In the study, participants used an unusual source to explore ways of giving directions: the popular children’s book “Where's Wally” (“Where's Waldo?” in the U.S. – Ed.).

“We collected the data by asking people to describe randomly selected characters in pictures from the book,” Micha Elsner, Assistant Professor at the Department of Linguistics, Ohio State University and co-author on the study, explained to Metro. “The data about listeners after finding a target character on the image was collected in the lab. We carried out several statistical analyses and it turned out that impact of the right order is about four tenths of a second.”

Researchers confirmed that when people described characters with reference to a landmark ("next to the sphinx is the man you're looking for"), they were more likely to place the landmark first if it's easier to see. Second, this ordering principle helps listeners find the target faster.

The study demonstrated that language and vision must work together to create good descriptions. It was previously thought the two worked independently, scientists said. 

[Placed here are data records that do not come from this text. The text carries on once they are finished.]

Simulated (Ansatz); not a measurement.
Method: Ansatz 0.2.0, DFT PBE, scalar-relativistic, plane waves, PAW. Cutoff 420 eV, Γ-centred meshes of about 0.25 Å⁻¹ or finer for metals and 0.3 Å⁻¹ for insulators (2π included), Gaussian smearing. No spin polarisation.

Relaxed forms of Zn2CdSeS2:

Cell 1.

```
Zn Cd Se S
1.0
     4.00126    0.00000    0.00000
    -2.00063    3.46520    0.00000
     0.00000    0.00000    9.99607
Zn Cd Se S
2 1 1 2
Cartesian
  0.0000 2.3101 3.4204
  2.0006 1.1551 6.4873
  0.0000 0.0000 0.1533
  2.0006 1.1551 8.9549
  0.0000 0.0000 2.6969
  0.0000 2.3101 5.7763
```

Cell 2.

Aside from people adeptly doling out directions, another application this research could find is in computer algorithms for automatic direction-giving. “It is also a step towards better automatically generated directions from systems like Google Maps,” Elsner added. “We'd like to actually implement a computer direction-giver that can do this.” 

In further research, scientists hope to make experiments to explore the psychological impact of specific visual features that are easier or harder to describe.